The various protocols for the preparation of sustainability reports referred to above comprised the following:
- GRI: the Global Reporting Initiative is a listing of all corporate disclosures, financial and nonfinancial. Many companies include in their sustainability report the GRI index requirement and where the information can be found (23 statements).
- WRI/WBCSD: World Resources Institute/World Business Council for Sustainable Development has written a standard covering GHG emissions (seven statements).
- SDG2030: The UN Sustainable Development Goals (two statements).
- Internal standards created by the corporation, generally without specifying the details of such standards (18 statements).
- SASB: Standards issued by the U.S. Sustainability Accounting Standards Board (one statement). These standards are being created for the investment community as opposed to other stakeholders. The one company that followed the SASB standards did not have an assurance report covering the disclosures.
- The new EU nonfinancial reporting directive (four statements).
- Other protocols, such as the Global Real Estate Sustainability Benchmark (GRESB) for real estate, the IPIECA for the petroleum industry, and the Carbon Disclosure Project (CDP) for carbon and fossil fuels.

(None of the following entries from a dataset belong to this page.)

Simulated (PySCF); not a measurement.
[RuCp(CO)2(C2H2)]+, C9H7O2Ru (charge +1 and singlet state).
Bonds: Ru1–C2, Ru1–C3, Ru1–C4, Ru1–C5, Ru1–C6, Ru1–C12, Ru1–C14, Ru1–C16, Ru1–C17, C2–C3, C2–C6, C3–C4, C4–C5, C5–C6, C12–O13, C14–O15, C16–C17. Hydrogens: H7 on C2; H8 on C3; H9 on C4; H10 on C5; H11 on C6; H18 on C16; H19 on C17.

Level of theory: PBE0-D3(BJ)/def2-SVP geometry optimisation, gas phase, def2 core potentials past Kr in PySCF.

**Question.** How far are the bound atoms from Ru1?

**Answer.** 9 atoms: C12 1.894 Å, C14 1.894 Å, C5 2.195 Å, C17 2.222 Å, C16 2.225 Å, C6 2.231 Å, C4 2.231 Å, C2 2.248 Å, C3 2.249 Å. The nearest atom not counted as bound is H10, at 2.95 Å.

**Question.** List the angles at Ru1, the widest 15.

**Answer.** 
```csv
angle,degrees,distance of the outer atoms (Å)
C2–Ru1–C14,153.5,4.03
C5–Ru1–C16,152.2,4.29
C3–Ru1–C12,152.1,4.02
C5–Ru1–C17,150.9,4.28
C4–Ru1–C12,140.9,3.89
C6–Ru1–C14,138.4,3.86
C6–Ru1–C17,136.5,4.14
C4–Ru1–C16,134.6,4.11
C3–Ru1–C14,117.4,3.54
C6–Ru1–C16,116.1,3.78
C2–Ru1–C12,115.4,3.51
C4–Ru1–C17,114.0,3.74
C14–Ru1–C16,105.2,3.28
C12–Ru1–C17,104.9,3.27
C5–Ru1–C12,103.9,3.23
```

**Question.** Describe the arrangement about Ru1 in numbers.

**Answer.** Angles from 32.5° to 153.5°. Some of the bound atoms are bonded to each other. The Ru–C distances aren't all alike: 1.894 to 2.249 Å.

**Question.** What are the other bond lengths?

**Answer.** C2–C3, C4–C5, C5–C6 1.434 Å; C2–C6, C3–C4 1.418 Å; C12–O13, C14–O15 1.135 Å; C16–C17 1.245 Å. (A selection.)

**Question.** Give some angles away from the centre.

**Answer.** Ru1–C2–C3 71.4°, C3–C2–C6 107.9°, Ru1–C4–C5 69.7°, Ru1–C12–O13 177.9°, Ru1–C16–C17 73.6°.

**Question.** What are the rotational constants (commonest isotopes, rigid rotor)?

Several companies referred to more than one protocol.
Some assurance statements covered areas in which accountants may not be expert, such as childcare. That statement indicated that the assurers spoke to a number of people, reviewed internal reports, and concluded that the corporation had “established appropriate systems.”
Portion of Report Given Assurance
The assurance statements usually stated what portion of the sustainability report the assurer was supporting. Some assurers gave very specific detail as to pages or data; others referred to the entire report. This is similar to the description of the financial statements in a standard audit report. A few of the reports were unclear as to what they were covering and the opinion expressed.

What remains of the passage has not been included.